Holding Policy Makers to Account: Monitoring Voting Patterns on Alcohol and Tobacco Policy in the Lithuanian Parliament
Introduction and Aims
Systematic monitoring of the parliamentary legislative processes, including voting of members of the Parliament (MPs) and factions, allows better understanding of the mechanisms for adoption of public health policies. The aim of this paper is to present a tool for monitoring voting on tobacco and alcohol control policies in the Lithuanian Parliament and consequent rating of MPs based on their voting.
Design and Methods
MP rating included the collection of voting data, qualitative assessment of the proposed amendments based on their potentially positive or negative impact on public health, and finally quantitative analysis of voting by applying certain weight coefficients.
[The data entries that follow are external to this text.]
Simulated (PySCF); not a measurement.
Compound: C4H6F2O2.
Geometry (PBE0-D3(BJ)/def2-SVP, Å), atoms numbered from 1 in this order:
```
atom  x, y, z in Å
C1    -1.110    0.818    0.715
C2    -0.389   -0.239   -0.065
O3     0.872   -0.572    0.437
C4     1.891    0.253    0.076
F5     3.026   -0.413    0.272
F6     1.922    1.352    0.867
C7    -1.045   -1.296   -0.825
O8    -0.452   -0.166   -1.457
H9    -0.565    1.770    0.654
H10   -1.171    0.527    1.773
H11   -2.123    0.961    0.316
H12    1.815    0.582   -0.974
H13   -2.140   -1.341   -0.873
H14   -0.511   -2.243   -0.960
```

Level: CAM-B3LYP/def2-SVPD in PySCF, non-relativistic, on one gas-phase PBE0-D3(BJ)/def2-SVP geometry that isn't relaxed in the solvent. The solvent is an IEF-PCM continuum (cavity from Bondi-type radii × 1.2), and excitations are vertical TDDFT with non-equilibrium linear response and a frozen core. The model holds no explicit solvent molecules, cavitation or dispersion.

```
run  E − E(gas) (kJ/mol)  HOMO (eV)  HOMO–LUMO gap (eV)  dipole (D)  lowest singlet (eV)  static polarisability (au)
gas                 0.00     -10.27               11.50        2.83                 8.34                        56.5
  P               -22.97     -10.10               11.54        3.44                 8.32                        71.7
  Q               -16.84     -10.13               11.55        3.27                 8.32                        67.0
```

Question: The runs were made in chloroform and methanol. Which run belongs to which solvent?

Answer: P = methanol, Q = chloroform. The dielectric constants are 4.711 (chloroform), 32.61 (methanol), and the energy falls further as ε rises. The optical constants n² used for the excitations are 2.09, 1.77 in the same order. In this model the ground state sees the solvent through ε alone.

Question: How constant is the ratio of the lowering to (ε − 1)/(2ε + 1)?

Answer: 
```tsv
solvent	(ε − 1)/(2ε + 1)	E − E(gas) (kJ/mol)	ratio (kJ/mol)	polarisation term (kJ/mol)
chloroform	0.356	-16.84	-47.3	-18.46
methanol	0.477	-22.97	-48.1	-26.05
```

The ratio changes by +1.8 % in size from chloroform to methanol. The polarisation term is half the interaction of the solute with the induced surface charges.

Analysis included 159 voting episodes. More than half (60%) of the MPs received low scores in the 2012–2016 Parliament′s term, and only a small proportion (3%) consistently supported evidence‐based alcohol and tobacco control policies. In contrast, only 26.5% MPs received low scores in the 2016–2018 half‐term. Significantly higher scores in the 2016–2018 half‐term reflect increased political support towards evidence‐based public health policies among the new political majority in Lithuania.
Discussion and Conclusions
MP rating has a potential to become a valuable tool used by various stakeholders for more objective assessment of specific public health commitments of political parties and individual politicians.